Method 1: Use Image Filenames As Instance Prompts What Method 1 Does When you specify the path to your image dataset, running the cell creates text files of each image caption (filename). These are then used instead of instance prompts.

To use this, simply do not input instance/class prompts or class path below. You will still need to input an instance_directory path and a class directory, as this is the path to all your dataset images and regularization images.

Method 2: Use Image Filenames alsongside Instance Prompts and Class Prompts

What Method 2 Does Like method one, this method extracts the filenames of all the images in a specified directory and saves them to a text file which can be used as input for machine learning models. Unlike the above section, though, you can use instance prompts and class prompts alongside basic extracted image captions.

What Are Instance and Class Prompts?

Instance and class prompts are additional text descriptions of the image content that can help improve the quality of the model's output.

Instance prompts describe specific objects or features within an image, such as "a red car" or "a smiling person." Class prompts describe more general concepts or categories, such as "a car" or "a person." By including these prompts in the training data, the model can learn to associate specific features with broader categories, resulting in more accurate and nuanced results.

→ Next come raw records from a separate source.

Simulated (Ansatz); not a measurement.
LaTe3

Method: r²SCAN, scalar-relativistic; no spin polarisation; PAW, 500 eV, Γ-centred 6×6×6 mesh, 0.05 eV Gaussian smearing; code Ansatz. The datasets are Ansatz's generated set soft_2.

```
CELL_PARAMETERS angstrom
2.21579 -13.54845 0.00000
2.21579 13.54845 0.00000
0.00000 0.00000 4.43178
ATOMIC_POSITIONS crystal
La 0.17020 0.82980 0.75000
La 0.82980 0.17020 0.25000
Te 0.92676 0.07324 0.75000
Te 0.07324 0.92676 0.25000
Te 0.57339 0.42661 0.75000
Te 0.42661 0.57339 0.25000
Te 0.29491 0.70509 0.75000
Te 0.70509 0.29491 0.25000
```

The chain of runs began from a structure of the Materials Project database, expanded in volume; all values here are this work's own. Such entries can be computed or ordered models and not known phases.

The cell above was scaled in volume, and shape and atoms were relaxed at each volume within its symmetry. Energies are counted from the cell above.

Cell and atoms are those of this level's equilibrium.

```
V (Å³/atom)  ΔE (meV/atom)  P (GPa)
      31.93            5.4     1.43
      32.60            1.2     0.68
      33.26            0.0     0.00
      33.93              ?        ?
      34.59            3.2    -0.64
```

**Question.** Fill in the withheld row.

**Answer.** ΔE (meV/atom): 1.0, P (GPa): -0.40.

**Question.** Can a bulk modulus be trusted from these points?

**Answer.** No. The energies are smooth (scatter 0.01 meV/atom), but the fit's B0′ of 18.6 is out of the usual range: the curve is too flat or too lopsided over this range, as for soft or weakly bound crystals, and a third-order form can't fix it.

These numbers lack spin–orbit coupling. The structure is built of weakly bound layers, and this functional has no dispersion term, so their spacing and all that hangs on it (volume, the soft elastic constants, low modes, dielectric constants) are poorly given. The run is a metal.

Please note that, if you're using class prompts, you do not have to provide class images yourself. The class prompt you provide will be used to generate these automatically from stable diffusion and save them to your drive.

IMPORTANT NOTE:

If you have the same word in both your instance and class prompt, it can lead to overfitting on that specific word. When this happens, the model may focus too heavily on that word and generate images that only match that word, rather than the overall concept. To avoid this, it's recommended to choose unique and distinct prompts for both the instance and class.

Pros and Cons of These Methods of Dataset Labeling

***Pros--***much more accurate text/image pairs than a general instance prompt (assuming good image captioning)

***Cons--***hand-captioning datasets is slow going, and tools like BLIP are not always accurate.